In police body-camera footage obtained by Democracy in Crisis, the scene in Washington, DC on Jan. 20 shows the war zone our nation really is right now. The balance of power in the battle—both on the streets then and in the courts today—is deeply asymmetrical, with the police and the government struggling to maintain control of all information related to the case.

This video is part of the vast digital archive of possible evidence in the case against more than 200 people facing decades in jail on charges of felony rioting, conspiracy to riot, inciting riot and property damage.

In the footage, a crowd comes around the corner carrying a large banner and many smaller signs and flags, wearing black jackets, hoodies and masks over their faces. As the group moves down the street, police on motorcycles and bicycles pursue them. One cop is pulled off of his bike, and newspaper boxes and trash cans fly into the street until the crowd is eventually kettled—pushed into a confined area with pepper spray, tear gas and other displays of force by police officers.

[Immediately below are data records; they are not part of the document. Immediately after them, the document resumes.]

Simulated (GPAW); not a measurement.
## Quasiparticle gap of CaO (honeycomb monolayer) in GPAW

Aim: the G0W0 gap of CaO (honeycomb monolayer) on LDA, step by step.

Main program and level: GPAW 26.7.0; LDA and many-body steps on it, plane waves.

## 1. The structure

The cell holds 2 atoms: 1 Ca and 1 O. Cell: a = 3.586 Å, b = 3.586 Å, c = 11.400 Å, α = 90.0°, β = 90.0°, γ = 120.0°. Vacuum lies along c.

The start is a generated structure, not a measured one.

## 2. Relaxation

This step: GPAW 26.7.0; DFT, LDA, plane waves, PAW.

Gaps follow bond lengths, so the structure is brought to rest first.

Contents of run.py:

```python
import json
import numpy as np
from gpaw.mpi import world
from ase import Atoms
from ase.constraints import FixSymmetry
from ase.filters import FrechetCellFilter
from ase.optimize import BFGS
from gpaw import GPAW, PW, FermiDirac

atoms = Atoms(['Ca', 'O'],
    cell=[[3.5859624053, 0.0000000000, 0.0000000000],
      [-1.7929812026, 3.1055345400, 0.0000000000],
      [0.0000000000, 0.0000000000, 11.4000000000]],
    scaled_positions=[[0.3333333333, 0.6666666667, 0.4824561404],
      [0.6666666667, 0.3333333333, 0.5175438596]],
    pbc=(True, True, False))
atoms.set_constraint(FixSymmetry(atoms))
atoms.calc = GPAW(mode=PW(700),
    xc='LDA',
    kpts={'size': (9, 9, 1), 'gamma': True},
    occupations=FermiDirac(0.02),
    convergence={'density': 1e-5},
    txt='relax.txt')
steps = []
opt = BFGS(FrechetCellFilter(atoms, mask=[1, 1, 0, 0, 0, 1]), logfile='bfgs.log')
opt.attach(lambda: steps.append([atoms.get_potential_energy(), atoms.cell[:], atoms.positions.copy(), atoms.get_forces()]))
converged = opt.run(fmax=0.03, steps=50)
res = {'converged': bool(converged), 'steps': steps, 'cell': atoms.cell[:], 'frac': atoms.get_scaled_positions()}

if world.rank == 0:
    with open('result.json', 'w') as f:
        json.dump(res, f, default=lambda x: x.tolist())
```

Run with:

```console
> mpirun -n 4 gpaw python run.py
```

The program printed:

The motorcycle cop from whose point of view the events unfold is holding a baton with both gloved hands, using it to pen in protesters. “You’re all in a bad spot,” the officer says. “And you put yourself there. Do you understand that?” He holds his stick against a man’s body.

He keeps pushing people. “Fall out if that’s what you need to do,” he says as a man with a masked face motions toward him. “You are a threat,” the officer hollers, and seems to hit the man with his stick. Then another officer pepper-sprays the crowd. Yet another pushes a protester into a tree. Plumes of chemical smoke rise above them as a flag flutters from the side of the building they are jammed up against. The officer tells the protesters not to clean their eyes and orders them to put their hands up, as they try to wash each others’ faces with water.

No one disputes the fact that property was damaged that day, or that police officers were injured. “Most of what occurred that day, if not all, was caught on some sort of video,” says Christopher Gowan, a law professor at American University and lawyer appointed to one of the defendants in the case. “Evidence is out there for the government to say, ‘This person is culpable of rioting, and this person clearly is not.’”

A 31-year-old Army vet and activist named Dane Powell pleaded guilty to two felony charges of rioting and assaulting a police officer in April. On July 7, he was sentenced to 36 months for each charge, with all but four suspended. In Powell’s case, the government had video evidence that showed him breaking windows of a Starbucks and throwing rocks at police officers, although they could not prove that any of his projectiles actually harmed anyone. “He’s not one of the persons whose participation was limited to marching, chanting or wearing black,” Judge Lynn Leibovitz said.

Prosecutor Jennifer Kerkhoff agreed, noting that Powell’s case was “not about wearing black… not about wearing a mask.” But a majority of the cases are about precisely that.

If Powell broke a certain window, 200 other people didn’t. But the government contends that wearing black in the vicinity of a black bloc action is evidence of criminal conspiracy. Jason Flores-Williams, a lawyer working for three defendants in the case, filed a motion pleading that the prosecution is illegal under the principle of strictissimi juris.

He explains the legal term: “When a fundamental right is at stake, like the First Amendment, then the government has a heightened duty to provide direct evidence against the people it is prosecuting, because if you don’t provide that direct evidence, then you run a serious risk of violating—and essentially gutting—a constitutional right by a criminal indictment, which is essentially what is happening in this case.”

Supporting the assault charge against Powell, the government cited the fact that he and others broke the police line as they were being kettled. The same language is used in the indictments against more than 200 defendants. Just after the 1:10 mark on the video, however, it appears that two streams of pepper spray are released at the left of the screen, before anyone begins to run, potentially pushing them toward the line.

Surely there is more police footage from the officers behind the protesters. We need to see it in order to know precisely what happened. Kerkhoff has filed a protective order to prevent defendants from sharing discovery with the press or civil attorneys, which would keep the public from knowing what the police, who were also dressed in identical clothing and covering their faces, did that day. The judge has not yet ruled on the protective order, but we will keep releasing the material we have obtained, while being careful—as were our sources—to protect the privacy of individuals.

A report by the Police Complaints Board and a civil suit filed by the ACLU detail some of the worst behavior of police officers, but it is vital for the public to actually see the state of dissent in America. This mass prosecution is a greater threat to the First Amendment rights than any anti-CNN meme the president might tweet. The thing you’re worried about is already happening.

“What the government is trying to do is send the message out… and say if you get anywhere near a protest that might be more than standing with your head lowered in a free speech zone like cattle… then you run the risk of being charged with a felony,” Flores-Williams says.